Let $C_1$ be the segment from $(2,-2)$ to $(4,4)$. Let $C_2$ be the segment from $(4,4)$ to $(-5,5)$. Let $C_3$ be the segment from $(-5,5)$ to $(2,-2)$.
Over the simply connected region $\{(x,y) \in \mathbb{R}^2 \ | \ x > 0\}$, the gradient of $f_1(x,y) = \arctan \dfrac{y}{x}$ is the vector field $\left(\dfrac{-y}{x^2+y^2},\dfrac{x}{x^2+y^2}\right)$, which is continuous over this region.
Since the curve $C_1$ lies entirely in this region, we have $\displaystyle\int_{C_1}\dfrac{x\,dy-y\,dx}{x^2+y^2} = f_1(4,4)-f_1(2,-2)$.
Over the simply connected region $\{(x,y) \in \mathbb{R}^2 \ | \ y > 0\}$, the gradient of $f_2(x,y) = \text{arccot} \dfrac{x}{y}$ is the vector field $\left(\dfrac{-y}{x^2+y^2},\dfrac{x}{x^2+y^2}\right)$, which is continuous over this region.
Since the curve $C_2$ lies entirely in this region, we have $\displaystyle\int_{C_2}\dfrac{x\,dy-y\,dx}{x^2+y^2} = f_2(-5,5)-f_2(4,4)$.

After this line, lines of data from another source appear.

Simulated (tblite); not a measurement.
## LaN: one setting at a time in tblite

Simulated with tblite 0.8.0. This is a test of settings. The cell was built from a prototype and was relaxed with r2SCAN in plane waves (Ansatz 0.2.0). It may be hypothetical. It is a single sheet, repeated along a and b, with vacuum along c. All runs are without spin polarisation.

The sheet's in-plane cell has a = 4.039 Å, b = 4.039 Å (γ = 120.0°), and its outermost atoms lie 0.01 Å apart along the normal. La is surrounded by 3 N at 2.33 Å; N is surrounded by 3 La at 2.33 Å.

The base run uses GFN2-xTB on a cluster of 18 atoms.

The curve $C_3$ is a straight line segment, which is parameterized by $x = t$, $y = -t$, for $t \in [-5,2]$. This is easy enough to evaluate (you should get that the integrand is $0$ on $C_3$).
Finally, add the three pieces together to get the answer.